As Jeb Bush prepares for a possible presidential campaign, the former Florida governor is looking to deal with what could be his biggest obstacle – fellow Floridian and fellow Republican Marco Rubio.

Rubio, a senator and one-time mentee of Bush, has made it clear that he is weighing a run for the White House, and has said that a possible Bush presidential campaign will not deter him.

The Bush camp is also worried about Florida’s changing demographics, which long favored Republicans in national elections. President Barack Obama won Florida in the last two presidential elections.

“Without Florida, he knows it would be hard to make the numbers work,” the New York Times quoted former Florida Gov. Bob Martinez as saying about Bush.

Bush, who has not made a formal announcement about running for president, and his campaign team have been aggressively reaching out to people active in elections, lawmakers and donors, trying to woo them with promised meetings with him, and work on his campaign if he runs.
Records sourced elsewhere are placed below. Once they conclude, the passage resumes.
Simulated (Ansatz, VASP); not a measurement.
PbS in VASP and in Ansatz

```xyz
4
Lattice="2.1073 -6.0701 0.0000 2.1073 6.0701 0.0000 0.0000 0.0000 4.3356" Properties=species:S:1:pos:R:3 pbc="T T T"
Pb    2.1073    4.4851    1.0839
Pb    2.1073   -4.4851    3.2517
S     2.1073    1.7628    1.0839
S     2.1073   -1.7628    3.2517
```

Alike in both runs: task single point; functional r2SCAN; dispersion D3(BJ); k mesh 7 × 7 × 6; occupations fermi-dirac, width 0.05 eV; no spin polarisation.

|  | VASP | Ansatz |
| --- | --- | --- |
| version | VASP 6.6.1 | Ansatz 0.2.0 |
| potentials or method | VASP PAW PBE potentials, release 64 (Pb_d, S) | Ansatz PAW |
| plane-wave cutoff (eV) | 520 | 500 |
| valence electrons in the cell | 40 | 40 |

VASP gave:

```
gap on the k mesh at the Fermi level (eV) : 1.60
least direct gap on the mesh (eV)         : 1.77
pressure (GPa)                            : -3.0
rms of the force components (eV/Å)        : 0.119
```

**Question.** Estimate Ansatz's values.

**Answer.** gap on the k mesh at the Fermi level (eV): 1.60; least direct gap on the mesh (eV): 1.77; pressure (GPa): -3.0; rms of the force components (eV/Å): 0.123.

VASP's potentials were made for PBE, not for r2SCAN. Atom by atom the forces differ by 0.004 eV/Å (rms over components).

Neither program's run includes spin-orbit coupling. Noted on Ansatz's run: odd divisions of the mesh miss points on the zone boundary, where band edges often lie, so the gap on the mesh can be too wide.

Those who know Bush say that he’s meticulous about cultivating relationships, and that he has worked hard at it from early years as governor.

“Jeb has taken the trouble to nurture these relationships,” said John McKager Stipanovich, a Republican lobbyist in Tallahassee, according to the Times. “They don’t even need to reach out in Florida. They never let go.”

The Times reports that below the radar, Bush’s supporters are trying to pressure Rubio into not running for president. One such supporter, David Johnson, who is interim executive director of the Florida GOP, sent a message to Rubio through a Times interview.

“I hope that is not going to happen,” Johnson said of Rubio also running for president if Bush decides to do so. “It’s going to cause a lot of problems in the state of Florida.”

Rubio should just stay in the Senate, Johnson added, depicting the Cuban-American lawmaker as “a young man that has a lot of potential.”

Besides Rubio, Bush also must contend with a changing population that has views more aligned with Democrats than with even a moderate Republican. That change is rooted in a growing Puerto Rican community in Central Florida, as well as younger Cuban-Americans who often don’t share their parents’ or grandparents’ more conservative views.

Rubio’s team, meanwhile, is in full-steam-ahead mode.

Rubio has said in interviews that senators make better presidents than governors because they must deal with broader issues.

While Rubio backers concede that many of the state’s movers and shakers lean toward Bush, they say Rubio – who has the kind of tough-on-foreign-policy approach that many conservatives like – has the ability to win support and money between now and the Florida presidential primary next March.

Bush backers are not so sure about Rubio’s ability to turn around the Bush battleship.

“The political leadership of Florida is going to be with Jeb Bush,” said State Senator Jack Latvala to the Times.